Paris to Firenza by Rail

Amsterdam to Paris, on Eurostar, was as excellent as anyone might wish. It was a shame that our un-necessarily late departure from A-dam wasted the opportunity to have a sidewalk café lunch in Paris. Taking the afternoon train gave us less than two hours to make the unfamiliar connection across town, from the arrival station at Gar du Nord to the Arteisa station at Bercy, for the overnight train to Florence.

The subway directions in Paris were accurate.  Two stops from Gard du Nord to Gard du Bercy.  I’d been dreading that connection but it turned out to be as easy and direct as the subway shuttle from Grand Central to Times Square.

However, from there on, not much went as well.  The problem again is the deteriorating situation with my traveling companion. Every thing I thought I knew about her is turned around. She’s a different person from the one I spent weeks with in New York.

She is quarrelsome and relentless. She has a very bad habit of insisting on her version of directions, complicated by her unwillingness to ask for new directions as soon as a sensible person should realize she is wrong.  But at least at this one time, it went well.

It was a 5 minute walk from the subway to the Bercy terminal where we would catch the Artesia Rail overnight train  to Florence. While there was nothing to mark the way, we simply followed the line of travelers dragging suitcases and wearing backpacks.

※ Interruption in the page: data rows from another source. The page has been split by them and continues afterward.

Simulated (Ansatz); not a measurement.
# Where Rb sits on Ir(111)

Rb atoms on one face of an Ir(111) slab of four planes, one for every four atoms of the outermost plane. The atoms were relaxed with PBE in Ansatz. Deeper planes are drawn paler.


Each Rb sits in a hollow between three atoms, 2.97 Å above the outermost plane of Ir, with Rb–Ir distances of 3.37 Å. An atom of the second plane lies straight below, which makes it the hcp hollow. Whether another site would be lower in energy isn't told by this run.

The rail station itself was the  first clue that this overnight rail journey was going to be a memorable experience . . . but not in a good way.

Train stations, like the trains they serve, were introduced at a time when their grand spaces and soaring architecture were an expression of the importance of the trains. Rail travel changed everything for everyone  in a way that jet airplanes and the Internet did for more recent generations. Trains were the first technological innovation in modern history that had such a profoundly democratic consequence across society, across all lines of class or privilege.

The great train stations in major cities rivaled cathedrals in grandeur and décor. They exceeded their religious counterparts in the numbers of people who used them every day.

Even today, the great train terminals of more than 100 years ago are exceptional places, held in high regard and greatly enjoyed in ways that bus stations and airports never have been and never will be. It is not at all unusual to see visitors in NY’s Grand Central or Washington’s Union Station who have come there just to enjoy the experience.

click to enlargeSo, to enter the low-ceilinged, plastic-walled, plastic-shell-chaired Bercy Station, a tired old Art Moderne cliche, was to revisit George Carlin’s riff on the significance of the word “terminal.” There was not even a lobby, just a waiting room.  It was predictor of the train itself.

The carriages must have been new back when Sophia Loren was a child.

The photos on the web site at http://www.raileurope.com/train-faq/european-trains/artesia/index.html are deceptive in a way that only professionally taken and cropped photos can be. But for ultimate in lies, outright fraudulent lies, nothing comes close to the YouTube video I saw (I’ll post it when I find it again) that showed elegant, clean rooms and a dining car with lovely linens and china.

What we experienced was paper plates, rude slow service, stale bread (and little of that), culminating in spaghetti that wasn’t a good as canned Chef Boyardi – all for $36 dollars per person – and they were miffed when I refused to tip. The service was, how to say? ah yes – LOUSY.

A short while after returning to our compartment, a dispute broke out down the end of the car. The head waiter from the dining car was threatening to have a young American girl arrested because she had made a reservation for dinner, heard the story from others in her group of what was being served, declined to show up and refused to pay. He was demanding that she pay but she eventually told him, “Shut the fuck up and get out of my face.”

He did and that was the last we saw of him or the threatened police.

I liked that girl.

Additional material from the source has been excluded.